Another early piece, Weaver’s Union 408, incorporated found objects, including caution tape. The weaving is again an homage to her father Alfred, and Cody found the materials she used in the equipment and toolboxes he worked with in construction. Alfred built her looms throughout Cody’s career, and for this piece, he built a shadow box to frame the textile. Weaver’s Union 408 now resides in the permanent collection of the Hilton Santa Fe Buffalo Thunder resort.
“I want people to understand that we, as Indian people, are not stagnant,” says Cody. “There can be traditions made by the current generation as well, and Native artists should be able to tell our own stories through our own artwork. For me, I had the foundation; it was put in place by my mom and grandmothers, and through conversations with my elders, I was able to expand upon these weavings. They all signed off on my ideas; they gave me their blessings to move forward with my projects, go off into left field, and just push what can be made on the loom.”
In a full-circle moment, Cody’s work has started to influence those who originally taught her. Her mother has won many awards throughout her career with her Burnt Water, Two Gray Hills, and Wide Ruins designs. But now, she’s created weavings with abstracted landscapes and breaking lines of symmetry. She, too, has become more fluid in her work.
And, just recently, Cody received a textile in the mail from her 90-year-old grandmother. “I sent her home with new materials, and she made a brand new piece with 20 colors of Germantown yarn,” Cody says. “She’s creating new Germantown textiles and said she feels like a new breath of life has come into her work.”
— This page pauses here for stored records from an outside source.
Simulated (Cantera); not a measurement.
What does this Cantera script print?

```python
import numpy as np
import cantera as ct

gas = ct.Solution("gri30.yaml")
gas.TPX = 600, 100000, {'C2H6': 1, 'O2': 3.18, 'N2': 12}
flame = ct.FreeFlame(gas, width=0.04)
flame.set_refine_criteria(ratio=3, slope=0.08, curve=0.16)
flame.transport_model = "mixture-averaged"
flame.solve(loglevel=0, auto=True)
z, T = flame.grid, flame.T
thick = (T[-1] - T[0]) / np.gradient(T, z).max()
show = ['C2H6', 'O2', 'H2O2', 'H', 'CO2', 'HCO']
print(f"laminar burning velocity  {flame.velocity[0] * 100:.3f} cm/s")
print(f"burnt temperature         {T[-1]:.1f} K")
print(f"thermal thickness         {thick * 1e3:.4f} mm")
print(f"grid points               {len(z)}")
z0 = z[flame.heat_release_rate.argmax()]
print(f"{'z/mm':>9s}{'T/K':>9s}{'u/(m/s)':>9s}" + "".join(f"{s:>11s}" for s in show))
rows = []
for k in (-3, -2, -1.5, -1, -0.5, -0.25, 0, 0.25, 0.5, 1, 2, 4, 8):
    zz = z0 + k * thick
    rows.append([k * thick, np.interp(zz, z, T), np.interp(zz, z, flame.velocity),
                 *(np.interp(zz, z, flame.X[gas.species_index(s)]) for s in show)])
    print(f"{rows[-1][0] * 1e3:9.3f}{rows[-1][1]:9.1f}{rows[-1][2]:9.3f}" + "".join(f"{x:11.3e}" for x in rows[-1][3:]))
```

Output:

For Cody, it’s not just succeeding but helping others do so as well. “I want to get to the next level. I want my career to be exciting, and it’s more exciting when others come along for the ride. And now I have kids, and I wonder what their future will be and whether it will include textiles. I want to open that door for them as well; I want them to explore that part of their creative selves. And I want to show them that creativity can give you a fruitful life in this current place in time, living right here where we do.”